No matter the level of throughput or complexity of the product, quality remains paramount for any manufacturer. The right IT investments can bring better oversight to the quality-control process. For example, a quality management system (QMS) can help manufacturers maintain consistent quality standards by tracking a wide range of variables. Statistical process control (SPC) can provide real-time data insights to identify and correct production issues. At the root of it all, data analytics set the tone for better production standards by illuminating trends and patterns in production.

The ROI of these IT investments is limitless with enhanced customer satisfaction and a stronger brand reputation, as well as fewer costs associated with rework, returns, and warranty claims. Where compliance and regulatory requirements loom, quality-control technologies can help manufacturers avoid fines and legal issues by tightening the tolerance for what passes and what fails at the end of the production line.

Cybersecurity

A wealth of technological opportunities is available for manufacturers willing to embrace IT. But with opportunity comes risk — specifically, the risk of digitizing without a cybersecurity mindset.

CPG manufacturers are prime targets for bad actors seeking to ransom data. Each new expansion of IT infrastructure increases a producer’s potential attack surface. As they make the smart decision to prioritize IT, manufacturers must make an even smarter decision and marry cybersecurity considerations to this decision. Whether in-house or outsourced, a security-first strategy enables producers to focus on the benefits of their IT investments rather than worry about dealing with the fallout of a data breach, ransomware event, or another hack.

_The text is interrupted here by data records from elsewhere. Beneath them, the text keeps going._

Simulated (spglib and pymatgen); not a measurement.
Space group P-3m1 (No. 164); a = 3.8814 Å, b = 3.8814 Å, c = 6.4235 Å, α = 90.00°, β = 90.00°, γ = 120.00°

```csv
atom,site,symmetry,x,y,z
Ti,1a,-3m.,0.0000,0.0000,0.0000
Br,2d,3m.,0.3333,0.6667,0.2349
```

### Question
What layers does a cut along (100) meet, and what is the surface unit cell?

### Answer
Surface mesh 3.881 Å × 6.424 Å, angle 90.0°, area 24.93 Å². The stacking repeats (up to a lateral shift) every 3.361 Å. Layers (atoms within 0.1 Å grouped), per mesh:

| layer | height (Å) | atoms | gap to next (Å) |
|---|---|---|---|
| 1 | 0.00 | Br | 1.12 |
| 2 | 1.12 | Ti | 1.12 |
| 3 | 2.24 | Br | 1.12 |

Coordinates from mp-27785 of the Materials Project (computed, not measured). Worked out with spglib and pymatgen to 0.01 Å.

Digitization is the way forward

CPG manufacturers who prioritize IT investments will have a considerable advantage as manufacturing grows more competitive. Their ability to see into production, identify optimizations, improve quality, and maximize throughput will help them remain agile and adaptable. With the right IT priorities and a commitment to monitoring and managing their digital investments, CPG producers can thrive amid mounting manufacturing challenges.